What is containerization#

A container is a package that simulates the underlying operating system and is packaged with all the dependecies that your application need to run. Unlike a Virtual Machine that simulates and virtualise the underlying hardware, a container only virtualise the OS. They provide a way to package applications with required dependencies that is seperated from the host OS. This enables the application to run out-of-the-box despite running on a different underlying enviroment other than the one its was compiled on. Containers basically act as lightweight VMs and they share the underlying OS.

Let me explain this in the simplest way possible. A developer builds an application that is supposed to run in an ubuntu 22.04. This basically means that if the developer wants to run the appplication in on another machine, they need to make sure that the target machine has the same operating system and dependencies installed. With the cloud, this issue is easy to reslove because you can get a VM on demand for a specified environment. Things get sticky when the application is being built collaboratively and the other developers have a different enviroment(windows is a good example) than the target enviroment. This makes it practically impossible run or test the application as Linux and windows dependencies are not compatible.

With containerization, the developer will just package the application in a container with all the dependencies required for the app to run alongside the runtime of choice(OS). If they were to share the application/code with another developer, all he/she needs is a container runtime enviroment(daemon) and the application will run out-of-the-box.

Origin of containers#

When we mention containers, what comes to mind to most is Docker. There are so many types of containers and the best way to learn either of the exhaustive list of types of containers is to understand the underlying technlogy behind. The concept of containerization dates back to chroot systemcall in Unix. This syscall allowed processes to change their root directory leading to isolation from the filesystem.

chroot#

Chroot is the first concept that led to the conception of container technology. It is used to change the root directory(/) of the current running process and its child processes.

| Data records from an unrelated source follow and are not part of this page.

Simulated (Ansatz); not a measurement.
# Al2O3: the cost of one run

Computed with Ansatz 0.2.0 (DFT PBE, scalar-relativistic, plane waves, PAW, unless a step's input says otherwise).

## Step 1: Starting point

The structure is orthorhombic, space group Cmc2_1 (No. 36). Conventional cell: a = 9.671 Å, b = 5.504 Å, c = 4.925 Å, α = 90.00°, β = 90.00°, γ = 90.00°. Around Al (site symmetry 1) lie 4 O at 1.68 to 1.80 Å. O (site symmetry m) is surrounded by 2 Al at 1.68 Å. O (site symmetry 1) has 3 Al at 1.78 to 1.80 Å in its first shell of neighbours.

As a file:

  • Your current working directory could be /home/myfiles and using chroot we can restrict the process we are running to that directory.
  • The change creates a restricted enviroment referred to as a chroot jail or jailed directory where the processes are limited to accessing only files within the new directory.
  • The tools is useful for:
    • Creating a test enviroment: Developers can create an isolated test environment for softwares without damaging the main system.
    • System Recovery Chroot can be used to repair a broken system such a repairing file systems or password recovery.
    • Reinstalling the Bootloader: If the bootloader is corrupted, chroot allows you to access the system enviroment to reinstall or repair it without affecting the main root system.
# Chroot syntax
$ chroot /path-to-new-root-dir  command-to-jail

# alternative
$ chroot /path-to-new-root-dir /path-to-server-process

The syntax above shows the basic usage of the chroot command in any Unix or Unix-like systems. We can also use comand options or flags. The concept of process isolation is heavily used in containerization. In 2000 FreeBSD introduced jails that was a build up of chroot and allowed for advanced isolation by allowing multiple indipendent enviroments on a single system complete with their own user and network configurations. These concepts brought about the idea of process isolation but was not the full blown idea of containerization

Cgroups#

A Control group is a Linux feature that limits, accounts for and isolates resource usage of a single or collection of processes. Some of the resouces include, CPU, memory, network, disk I/O etc.. Control groups are used to control how much a given resouce can be used by a process or set of processes.They are the key componet in a container because there are multiple processes running in a container and the usage of each has to be curbed to avoid resource over usage by a process. They enable fine-grained control over system reource allocation for groups and processes

NameSpaces#

Namespaces are a feature found in Linux that offer isolation of system resources to different specified processes. They give an illussion that a process has its private instance of a resource. This could be resources such as filesystems, processID and network intefaces.

There are multiple types of Namespaces: Note: for better understanding, in the explanations below, we will use room as a representative of an isolated enviroment with dedicated resources. 1.Process ID namespace sets a process ID to processes for identification and makes sure that a process in one ‘room’ does not know about another. 2.Unix Timesharing system(UTS) Namespace Isolates hostnames and domain names. allow each ‘room’ to have its own hostname and domain name and the hostname can be renamed without affecting the host OS 3.Inter-process Communication (IPC) Namespace Seperates shared resources such asshared memory and message queues and ensure that such resources are not accessible to other rooms. 4.Network Namespace Isolates network interphases, Internet protocol address(IP) and ensures that each room has its own network configurations. 5.User namepaces Isolates users and group ID’s. A process can have root priviledges in one room but not in the main host OS 6. Cgroup Namespace Makes a ‘room’ ’think’ it has its own set of resources by isolating its own set of reources.

Together, namespaces and Cgroups form the backbone of container technology, enabling secure and efficient application deployment in modern cloud environments. Some examples of container technology is Docker, Kubernetes, Podman, and LXD.